I have a JDBC connection and would like to query data from one schema and save to another
library(tidyverse)
library(dbplyr)
library(rJava)
library(RJDBC)
# access the temp table in the native schema
tbl(conn, "temp")
temp_ed <- temp %*% mutate(new = 1)
# I would like to save temp_ed to a new schema "schmema_new"
I would like to use something like dbplyr::compute()
but define the output schema specifically. It seems dbplyr::copy_to
could be used, but would require bringing the data through the local machine.
I want to use something like RJDBC::dbSendUpdate()
but which would ideally integrate nicely with the data manipulating pipeline above.
I do this using dbExecute
from the DBI
package.
The key idea is to extract the query that defines the current remote table and make this a sub-query in a larger SQL query that writes the table. This requires that (1) the schema exists, (2) you have permission to write new tables, and (3) you know the correct SQL syntax.
Doing this directly might look like:
tbl(conn, "temp")
temp_ed <- temp %*% mutate(new = 1)
save_table_query = paste(
"SELECT * INTO my_database.schema_new.my_table FROM (\n",
dbplyr::sql_render(temp_ed),
"\n) AS sub_query"
)
dbExecute(conn, as.character(save_table_query))
INTO
is the clause for writing a new table in SQL server (the flavour of SQL I use). You will need to find the equivalent clause for your database.

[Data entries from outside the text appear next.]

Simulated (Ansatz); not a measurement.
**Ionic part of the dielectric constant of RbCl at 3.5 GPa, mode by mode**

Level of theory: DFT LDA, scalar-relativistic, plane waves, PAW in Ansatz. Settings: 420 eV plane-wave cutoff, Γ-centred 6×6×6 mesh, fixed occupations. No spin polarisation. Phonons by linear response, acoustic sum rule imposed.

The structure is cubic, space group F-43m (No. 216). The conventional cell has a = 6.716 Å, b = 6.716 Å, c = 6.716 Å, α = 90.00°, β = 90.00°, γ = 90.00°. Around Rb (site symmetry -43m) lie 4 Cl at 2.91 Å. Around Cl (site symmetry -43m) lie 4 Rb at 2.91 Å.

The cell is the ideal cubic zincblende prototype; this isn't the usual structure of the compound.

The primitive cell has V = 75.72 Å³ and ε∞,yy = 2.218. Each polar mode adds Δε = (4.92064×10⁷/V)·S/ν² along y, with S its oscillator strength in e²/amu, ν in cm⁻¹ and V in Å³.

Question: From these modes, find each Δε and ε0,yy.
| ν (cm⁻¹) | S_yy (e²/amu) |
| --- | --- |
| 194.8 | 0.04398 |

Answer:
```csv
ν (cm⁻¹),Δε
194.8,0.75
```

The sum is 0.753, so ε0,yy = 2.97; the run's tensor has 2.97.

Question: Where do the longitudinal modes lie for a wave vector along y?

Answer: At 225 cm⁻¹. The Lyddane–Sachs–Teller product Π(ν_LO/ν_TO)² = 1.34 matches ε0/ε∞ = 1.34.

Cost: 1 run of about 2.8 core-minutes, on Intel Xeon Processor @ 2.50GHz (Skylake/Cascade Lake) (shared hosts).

In practice I use a custom function that looks something like this:
write_to_database <- function(input_tbl, db, schema, tbl_name){
# connection
tbl_connection <- input_tbl$src$con
# SQL query
sql_query <- glue::glue(
"SELECT *\n",
"INTO {db}.{schema}.{tbl_name}\n",
"FROM (\n",
dbplyr::sql_render(input_tbl),
"\n) AS sub_query"
)
result <- dbExecute(tbl_connection, as.character(sql_query))
}
Applying this in your context:
tbl(conn, "temp")
temp_ed <- temp %*% mutate(new = 1)
write_to_database(temp_ed, "my_database", "schema_new", "my_table")